Blogotional did a great job of bringing together my call for us to learn from any corner we can with pyromaniacs concerns about the decline of the concept of evangelical as in any way useful as a definition.
One of the things that Phil and I spoke of minutes before the first london bombers was what we termed an evangelical war over doctrine which was being fought by theological ‘terrorists’. Up till now I havent wanted to share that term as recent events made it seem inappropriate. Imagine my surprise when I heard the real terrorists described today on the BBC as using ’emergent’ techniqes! (I dont think we should read too much into that……!)
If recent events have taught us anything it is that ideas matter. Truth is vital when you are a copper trying to decide in seconds if the man you are about to shoot dead really is a terrorist or instead a well-wrapped Brazillian electrician who doesnt realise that this is about as warm as summer ever gets over here.
It also matters to terrorists who wouldnt do what they do unless they believed certain beliefs.
When we spoke about evangelical terrorism, we didnt mean to imply that there was any real similarity between evangelicals who I have sometimes tongue-in-cheek called “neo-liberals” What we meant was that the very eddifice of evangelicalism is under attack from many different quarters and in a non-organised way. Sadly, many of those attacking the eddifice are probably genuine, and do not realise that they are endangering the very concept of evangelicalism. I trust that by the time you have finished reading the rest of this post you will understand the seriousness of the batttle for truth we face
In the church, our enemy is never flesh and blood. The battle for truth happens on many fronts. Rather than an organised war, what we find is a preacher here and a theologian there attacking a single facet of our wonderful gospel whilst claiming that they want to keep every other doctrine intact. The men and women who are doing this are usually totally unaware that taken together with all the others attacking different aspects of the truth from within evangelicalism there is next to nothing left that isnt under attack!
This idea is never more clear than in the penal substitution debate. An attempt was made to bring together proponents of penal substitutionary atonement and men like Steve Chalke who oppose it in a symposium, the results of which were announced today in a press statement.
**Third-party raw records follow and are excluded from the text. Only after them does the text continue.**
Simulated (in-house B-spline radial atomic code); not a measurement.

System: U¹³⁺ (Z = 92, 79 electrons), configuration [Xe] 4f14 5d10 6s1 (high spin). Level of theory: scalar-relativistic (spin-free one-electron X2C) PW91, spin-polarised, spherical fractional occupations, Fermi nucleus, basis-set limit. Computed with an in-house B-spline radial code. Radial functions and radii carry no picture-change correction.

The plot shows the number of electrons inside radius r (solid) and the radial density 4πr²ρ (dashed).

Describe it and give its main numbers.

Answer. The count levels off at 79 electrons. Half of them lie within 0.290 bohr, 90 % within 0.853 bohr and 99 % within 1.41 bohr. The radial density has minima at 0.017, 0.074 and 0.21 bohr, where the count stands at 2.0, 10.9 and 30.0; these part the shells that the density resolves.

Attempts to learn from both sides of a debate like this have to be welcome. At first sight it might seem that the conclusions of this symposium would also be welcome to me. They werent.
Joel Edwards said “…we welcome the fact that both Steve Chalke and Alan Mann affirmed their willingness to continue creative engagement with penal substitutionary atonement, and to work alongside its proponents in the cause of the gospel. In the spirit of the symposium, we hope that others will continue to listen to their concerns.”
Suddenly, it seems that we are all one big happy family willing to work alongside each other for the sake of the gospel. The trouble is without a penal substitution I cannot see how there is much of a gospel to work together for. Meanwhile, on the other side of the fence, others say that the gospel that I and many others preach amounts to nothing more than a theory of “cosmic child abuse”. It simply cannot be the case that both sides are right. One or other group of people are not evangelical, and it is interesting that this quote made me feel that we are so on the back foot that it almost sounded like it was those who hold to penal subsitution that were being considered for ejection from the EA!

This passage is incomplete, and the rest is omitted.